When we rechunked at 400 tokens with sentence boundary detection, a few things happened. Each chunk became more semantically specific. Embedding precision improved: the right chunk started scoring much higher than the competing chunks for a given query. We could reduce top-k from 20 back to 8 and retrieval quality was better than it had been at top-k 20 with the large chunks. Smaller top-k meant the search needed to find fewer candidates, which meant we could work with a lower ef_search and still get good recall. The whole latency budget opened up.

The query pattern problem was the one that took longest to recognize because it required looking at real user behavior rather than system metrics.

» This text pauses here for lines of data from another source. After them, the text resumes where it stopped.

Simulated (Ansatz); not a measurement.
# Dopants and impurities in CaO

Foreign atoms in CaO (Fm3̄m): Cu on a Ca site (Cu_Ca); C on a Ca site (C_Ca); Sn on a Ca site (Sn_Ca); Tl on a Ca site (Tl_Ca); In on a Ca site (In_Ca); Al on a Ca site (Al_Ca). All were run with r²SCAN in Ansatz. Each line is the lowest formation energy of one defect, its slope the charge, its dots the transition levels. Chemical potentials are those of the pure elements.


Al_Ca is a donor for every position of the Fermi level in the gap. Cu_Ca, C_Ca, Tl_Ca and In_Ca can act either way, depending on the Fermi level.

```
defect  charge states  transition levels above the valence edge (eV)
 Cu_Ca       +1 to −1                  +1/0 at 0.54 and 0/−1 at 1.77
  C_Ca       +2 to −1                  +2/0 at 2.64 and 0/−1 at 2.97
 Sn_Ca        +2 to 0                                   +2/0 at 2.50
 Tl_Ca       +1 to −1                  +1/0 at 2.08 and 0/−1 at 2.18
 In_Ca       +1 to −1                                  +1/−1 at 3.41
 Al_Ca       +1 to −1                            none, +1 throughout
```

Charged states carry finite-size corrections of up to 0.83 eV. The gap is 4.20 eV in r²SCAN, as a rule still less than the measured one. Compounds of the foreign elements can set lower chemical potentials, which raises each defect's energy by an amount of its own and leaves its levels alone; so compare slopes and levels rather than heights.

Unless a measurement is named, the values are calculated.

Our test queries were clean. Things like "what is the repayment schedule for a six-month loan" or "how do I update my account details." Short, grammatically complete, specific. Production queries were different. Users typed things like "if i paid already but they say i haven't whats next," or "loan repayment i made last Tuesday still showing pending my account," or just "charges." Longer, noisier, often mid-thought rather than complete sentences.

There were two effects. The immediate one was latency: embedding longer strings takes slightly more time, and some of the query preprocessing we had written for test queries was not handling the noisier real-world format cleanly, occasionally producing malformed inputs that triggered retries. The more significant effect was retrieval quality.

Long, ambiguous queries embed into a different region of the vector space than short, specific queries about the same topic. The HNSW graph had been built from chunks with specific, topic-focused embeddings. The noisy production queries were often landing far enough from those embeddings that the nearest neighbors were adjacent-topic chunks rather than directly relevant ones. The system had been benchmarked on queries that mapped neatly to the chunk embeddings. Real users were not generating those queries.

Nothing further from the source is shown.